Diners, Drive-Ins and Menu Transcription

6/11/2023

Introduction

For my next adventure with SingularAgent, I was looking for some repetitive and boring work on the internet. The kind of work that artificial intelligence software would be a perfect fit for. I came across a website called Amazon Mechanical Turk. Amazon Mechanical Turk (MTurk) is a crowdsourcing marketplace that makes it easier for individuals and businesses to outsource their processes and jobs to a distributed workforce who can perform these tasks virtually. There is a wide variety of tasks available for workers to perform on the website. The tasks include: taking surveys, typing up receipts / PDFs / LinkedIn profiles, making bounding boxes in pictures for cars / people / mice, rating profile photos, and more. I found one task that was particularly suited for SingularAgent's current abilities. Today I am announcing that SingularAgent can read a restaurant menu off of a  website and then type up the results.

Read Process

To start off, the restaurant website can't contain a menu that is an image or a link to a PDF. The menu actually needs to be stored in the HTML of the web pages. The more structured the data is, the easier it is for SingularAgent to parse it. The type of menu item information that a restaurant menu typically contains is exactly what you would expect: category, name, description (or ingredients), and the price. Before I start the read process, I inspect the HTML code to see how the restaurant menu is structured.
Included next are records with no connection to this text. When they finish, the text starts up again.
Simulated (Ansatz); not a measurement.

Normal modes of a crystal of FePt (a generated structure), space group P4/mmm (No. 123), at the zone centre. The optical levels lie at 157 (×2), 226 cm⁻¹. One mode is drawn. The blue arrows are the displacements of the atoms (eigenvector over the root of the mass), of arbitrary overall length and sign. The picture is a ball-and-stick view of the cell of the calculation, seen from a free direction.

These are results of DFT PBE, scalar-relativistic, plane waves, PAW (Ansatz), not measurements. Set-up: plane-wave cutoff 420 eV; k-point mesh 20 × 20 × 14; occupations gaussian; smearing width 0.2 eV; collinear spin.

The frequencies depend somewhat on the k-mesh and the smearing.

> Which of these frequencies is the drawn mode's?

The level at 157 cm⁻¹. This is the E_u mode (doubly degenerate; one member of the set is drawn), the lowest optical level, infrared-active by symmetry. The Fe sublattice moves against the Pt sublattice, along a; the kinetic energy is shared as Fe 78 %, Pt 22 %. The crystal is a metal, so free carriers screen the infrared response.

The read process has the following parameters: url, parentClass, categoryXPath, categoryNameXPath, itemXPath, itemNameXPath, itemDescriptionXPath, itemPriceXPath, and groupIndex. The url parameter contains the address of the website with the restaurant menu. The parentClass parameter is used so that SingularAgent searches for the parent class of the menu and doesn't need to copy the HTML of the entire page. SingularAgent uses an expression language called XPath to query (read) the web page. An example of an XPath expression is .//*[@class='item-name']. This expression selects all nodes descendant of the current node that have a class attribute with a value of "item-name". The categoryXPath is the expression that selects where the category exists and the categoryNameXPath selects where the name of the category exists. The groupIndex value is 0 by default. The groupIndex parameter is used if a menu is stored on multiple pages of a website. If the first page retrieved 50 menu items, then before I rerun the read process I change the groupIndex value to 50 and update the url to the next web page so that it doesn't overwrite the original menu items.

The read process starts by opening up Google Chrome and navigating to the website provided by the url parameter. Then inspect is opened and the HTML on the webpage is copied to the clipboard of the computer. SingularAgent reads the HTML text off of the clipboard and converts the HTML to a valid XML format. The XmlDocument object doesn't allow empty tags that have a start tag (such as <br>) without a closetag (</br> doesn't exist). After the text is loaded into the XmlDocument object, the XPath expressions select the menu item values. The menu item values are then saved into files on the computer.

Type Process

First, SingularAgent determines how many menu items it needs to type in (based on the previous files saved) and presses the Add Row button that many times minus ten (since there are ten rows to start). Then it clicks into the first Menu Category field and starts entering the data. I quickly discovered that it is much faster for SingularAgent to save the text to the clipboard and then paste it into each field then trying to type out each character individually. Once it finishes typing everything, the menu item values that were saved into files are deleted from the computer.

Demos

The YouTube videos containing SingularAgent demoing these processes can be seen below.

Using artificial intelligence software for repetitious tasks is much more efficient than having a human do it. The human can review the work that the AI has completed for quality purposes. Together we can accomplish so much more.